For Mother's Day this year, I have one small request.
Please, fellow mamas, stop warning me that motherhood is passing me by too quickly.
Because I get it: one day, I will look up and my daughter, who is just starting high school, will be in a graduation gown. My ten-year-old twins will be parallel parking. My seven-year-old chubby-cheeked baby will be texting his girlfriend.
I have heard your warnings and I promise not to complain no one told me. I might even had a T-shirt made: “I get it. It goes fast. I AM ENJOYING IT!”
Here’s why I need your encouragement and grace much more than I need your warnings and expectations:
First, life is more than motherhood.
I have been at this mom-ing thing for more than a decade. Do I remember every first step and every toothless grin? Of course not.

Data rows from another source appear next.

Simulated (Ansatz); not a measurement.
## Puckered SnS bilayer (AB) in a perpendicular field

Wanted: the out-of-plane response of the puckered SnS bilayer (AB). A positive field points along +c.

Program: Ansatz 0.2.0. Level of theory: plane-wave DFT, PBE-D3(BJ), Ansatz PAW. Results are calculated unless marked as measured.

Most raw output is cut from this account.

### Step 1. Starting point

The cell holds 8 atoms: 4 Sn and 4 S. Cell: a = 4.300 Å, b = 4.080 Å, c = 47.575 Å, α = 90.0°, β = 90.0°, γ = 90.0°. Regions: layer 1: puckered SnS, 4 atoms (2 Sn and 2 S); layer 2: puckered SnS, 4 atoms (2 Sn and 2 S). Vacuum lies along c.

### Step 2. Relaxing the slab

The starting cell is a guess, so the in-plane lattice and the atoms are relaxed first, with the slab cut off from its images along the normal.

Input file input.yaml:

But I do remember enough to know that each of them delighted my heart at the time. Every wobbly step and Christmas-morning moment was so fun, so joy-filled right then.
Know what else has brought me unbelievable joy? The first time I danced with my husband, all the times I have snort-laughed with my friends, and every Technicolor sunset I’ve watched.
A life of gratitude—one tuned to the unique blessings from God—is filled with one million moments that will take your breath away. Let’s celebrate each of them.
Let’s not tell each other that washing your baby’s hair is all there is and joy disappears when she can do it herself.
Second, let’s not mourn our children’s growing independence.
My daughter is starting high school soon and we are about to witness one significant moment after another—dances, and driving, and the drama of the SAT.
Then, in four years, she will pack up her room and drive to college, where she will (God-willing) be a servant-hearted, Christ-loving member of society. Hallelujah and pass the chocolate.
Because, what exactly is the alternative? Suggest that when she leaves home she takes with her my identity? That’s a lot of extra baggage for her to pack up with her new dorm-room comforter.
Or worse, paralyze her independence by convincing her that childhood is where the magic is and life only gets complicated after she moves out?
That’s a lie. I have zero interest in fulfilling some Pinterest-version of life that piles magical expectations on any hard, sinful season of this life.
Childhood, like adulthood, is complicated with so many mistakes and failures and all you can really count on is the life-giving grace of our God. That is the constant, whether you’re celebrating your 13th birthday, your 30th, or your 93rd.
Third, moms need encouragement, not more expectations.
Yes, motherhood is a gift, but it is also so hard. Those of us in the thick of it don’t have the luxury of zooming out and understanding which decisions were right and which were catastrophic. Not yet.
We are zoomed in very closely on whether it’s time to wean the baby, if our struggling reader should repeat kindergarten, and what age is right for her to have her own phone.
We all feel much like my husband, the marathon runner. At Mile 18 of his race, he is in zone of putting one foot in front of the other. He is bone-tired, frustrated with his performance so far, and trying his best to finish.
At that moment, he needs water and cheering. He does not need me to pull him aside and tell him he should really be enjoying this experience more.
So, to those of you moms who have the finish-line gift of perspective, remember how it felt to be terrified you’re not doing it right. Meet us young(er) mamas where we are and give us the encouragement we need at a soul-deep level.
Finally, remind us of the sweet grace we have through His Son, Jesus.
We want this more than you can imagine. We don’t need more expectations piled on us during this delicate season. We are so hungry for the good news that even this season (especially this season) is filled with our disappointments and failure and sin—and that’s okay.
Why? Because we also have Easter, and the empty tomb, and a God who loves us, even when we totally mess up this mothering thing.
And yes, we hear you, motherhood is precious.
And it all passes in the blink of an eye.